The Korea IT Times held an interview with Cho Sung-Kap, president of International Cooperation Agency for Korea IT (ICA) at the Ministry of the Information and Communication to discover the agency's aims, its involvement with the 'IT 839 project.' Following are excerpts from the interview.
Q: How important is the 'IT839 project' in economic terms
|Cho Sung-Kap |
President of International Cooperation Agency for Korea IT (ICA)
A: We at ICA call the 'IT 839 project the'IT 8392 project. This is because we believe the goal of achieving a national per capita income of US$20,000 begins with the project.
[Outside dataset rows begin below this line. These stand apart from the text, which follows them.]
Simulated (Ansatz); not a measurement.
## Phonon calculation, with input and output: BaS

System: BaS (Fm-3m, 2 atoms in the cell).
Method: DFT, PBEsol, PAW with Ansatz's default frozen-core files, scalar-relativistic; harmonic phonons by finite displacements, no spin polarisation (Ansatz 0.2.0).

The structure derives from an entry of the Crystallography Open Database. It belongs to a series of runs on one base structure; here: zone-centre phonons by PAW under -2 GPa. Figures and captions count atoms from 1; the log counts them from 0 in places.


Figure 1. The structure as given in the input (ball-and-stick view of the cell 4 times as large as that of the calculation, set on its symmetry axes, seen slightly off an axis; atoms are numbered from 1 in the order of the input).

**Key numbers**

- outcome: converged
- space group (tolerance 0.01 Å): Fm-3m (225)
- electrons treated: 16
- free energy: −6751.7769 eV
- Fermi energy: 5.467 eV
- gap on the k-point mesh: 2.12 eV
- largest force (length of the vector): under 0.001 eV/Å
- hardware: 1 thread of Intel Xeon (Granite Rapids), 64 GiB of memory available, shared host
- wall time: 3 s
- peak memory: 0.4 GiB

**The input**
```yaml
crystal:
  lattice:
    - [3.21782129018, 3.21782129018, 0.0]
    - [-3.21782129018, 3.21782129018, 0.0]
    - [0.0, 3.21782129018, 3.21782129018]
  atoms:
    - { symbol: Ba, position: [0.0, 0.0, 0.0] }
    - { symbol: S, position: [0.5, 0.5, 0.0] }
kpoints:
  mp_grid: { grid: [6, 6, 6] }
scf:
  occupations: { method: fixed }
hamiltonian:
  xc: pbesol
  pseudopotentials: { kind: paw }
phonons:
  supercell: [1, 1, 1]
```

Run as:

As you know, Korea lacks in natural resources, land and population. In addition, as recently as four to five years ago, not much could come into mind when people overseas spoke of Korea. Despite such shortcomings, however, Korea was able to record US$245 billion in exports in 2004, a remarkable advance since it posted just US$100 million in annual exports three decades ago.
Moreover, the nation has won official recognition from the OECD that it ranks top for its competitive strength in exports in the IT sector. I believe that from now on we have to embark on a mission to ensure the IT industry acts as an engine of growth in bringing national per capita GDP to betweenUS$20,000 and 30,000.
Q: What steps and measures should be taken to revamp the nation's IT industry
A: First of all, I think we should have a capitalistic mindset, upholding market principles. Even though China, for instance, is a communist state, the Chinese people are much closer to market-oriented thinking. To put it differently, if there is someone who is more able to perform a given task, he or she can garner respect for their performance despite their age, gender or background. Likewise, I think that we can overcome our handicaps in terms of natural resources, land and population, only when we are armed with this sense of morality and capitalistic mindset.
Secondly, I hope that our two million professionals in the IT industry keep in mind that the people we are competing with in China are businessmen, a powerful resource numbering about 60 million and who have this capitalistic mindset, and incomes of up to US$100,000, as well.
This again reminds us of their strength and we should straighten our minds all the more, and devote our energies in the development of products and take every precaution in our operations. Even such efforts, however, do not guarantee our success.
Q: What role can ICA play to consolidate Korea's status as a world IT powerhouse
A: Today, national IT exports are characterized by being centered on a limited number of items, such as semiconductors, cellular phones and TFT-LCDs, from mostly large conglomerates in particular regions. Game software and other digital contents, for instance, occupy a mere two to three percent of the total. Moreover, IT exports by large conglomerates account for more than 70 percent of the total amount.
To counter this imbalance, the ICA is concentrating its efforts to give assistance to small and medium-size IT companies whose lack of personnel resources, capital and software make it difficult for them to have easy access to invaluable information in a rapidly changing market.
By forging networks through diversified routes, our job is to provide quality information as much as we can so that companies can diversify cooperative relations and concentrate on seeking opportunities overseas. This, I believe, is the most important task we should be actively engaged in.
Until recently, it had been difficult to properly evaluate any achievement made by those working at the government or its agencies. These days, however, it is a different story, given the sophistication of achievement measuring systems. With this in mind, we at ICA are ready to work on a pay-by-performance basis to support the private sector in achieving its goals.